This is a strange thought, but stick with me.
A cow is a cow because it believes it’s a cow. It just does cow things—munching grass, staring into space with that profound, empty look, generally being an udder-equipped philosopher. It never wakes up and decides, “You know what? Today, I’m going to be an athlete.” The script is set. The role is accepted.
And for most of us, it’s the same. We are what we believe we are, which is usually a perfect, one-to-one match for what we were told we are.
You are what you believe you are. Not what your 9th-grade teacher said. Not what your nosy uncle decided after watching you spill chai. Not even what your report card screamed in red ink.
But here’s the twist: unless you stop and actually think about who you are and what you believe… you’ll just remain what they told you to be. Like a default wallpaper that never gets changed.
From the moment we’re born, society gives us a rule book. A long, boring, dusty one. Somewhere between “Boys don’t cry” and “Girls shouldn’t speak too loud,” they quietly slipped in your personality type, your career path, your success ceiling, and your role in the drama called life. We didn’t question it. We just copied it.
Why?
Because no one told us we could ask, “Wait, what if I’m not what I’ve been told I am?”
That question—this tiny rebellious thought—is where the magic begins. It’s where self-transformation takes root.
But then there are the others. The weirdos. The outliers. The people who, somewhere between their morning chai and their evening bhindi, hit a mental pause button. They look at the rulebook and a simple, dangerous thought pops into their head:
What if this isn’t me?
I see it in the stories of the greats. The ones who came from nothing. Born into poverty, told they were small, that their fate was sealed. Most people in their place would accept it. It’s the hand they were dealt. The script they were given.
But not them.
They’d be sitting there, maybe on a plastic stool in a tiny room, and they’d see an image of themselves in their mind—an image that didn’t match the one society was showing them. The guy from the slums saw a CEO. The girl with no education saw an artist. And in that tiny, private moment, they decided that the truth wasn’t what they were told. The truth was what they felt inside.
And from that one, tiny, rebellious thought, all the action, all the change, all the success begins.
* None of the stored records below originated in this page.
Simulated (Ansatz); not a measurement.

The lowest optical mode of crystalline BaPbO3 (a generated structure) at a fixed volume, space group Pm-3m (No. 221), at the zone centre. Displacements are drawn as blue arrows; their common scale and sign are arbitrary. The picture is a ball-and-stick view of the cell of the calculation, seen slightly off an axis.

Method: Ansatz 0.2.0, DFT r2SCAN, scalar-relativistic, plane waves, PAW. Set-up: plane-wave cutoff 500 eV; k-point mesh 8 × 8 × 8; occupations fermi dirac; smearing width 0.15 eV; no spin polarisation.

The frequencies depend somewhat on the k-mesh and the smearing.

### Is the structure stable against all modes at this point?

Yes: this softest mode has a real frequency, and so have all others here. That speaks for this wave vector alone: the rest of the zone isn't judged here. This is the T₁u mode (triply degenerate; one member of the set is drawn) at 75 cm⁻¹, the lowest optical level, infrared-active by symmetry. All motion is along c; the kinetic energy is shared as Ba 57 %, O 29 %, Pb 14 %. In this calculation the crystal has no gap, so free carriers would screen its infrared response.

This is the funny part. We’re all running around, trying to prove some rulebook right. Some dude—thousands of years ago—decided that this is how we should be, based on some script, some ancient thought, some cultural norm. And that guy is probably long gone, hopefully resting in peace, maybe even laughing at us. And here we are, still running on his old software.
How wild is that?
I’m not saying we should all go become monks and live in the Himalayas. I’m just saying, take a moment. Look at the self-image you have in your head. Is it truly yours? Or did someone else paste it there when you weren’t looking?
If it matches, great. Awesome. No problem.
If someone makes you feel small, and you start believing it… you’ll stay small. But the day you say, “This is not my final version,” the game changes. That’s the beginning of growth. Of greatness.
But if it doesn’t? If there’s a gap between who you believe you are and who you’re told you are… don’t just accept it. That gap is the space where all the good stuff happens. It’s where you start chiseling away at the statue others made for you, scrap by scrap.
Me? I’m still scraping and still transforming.
Still a work in progress. And I think that’s the point.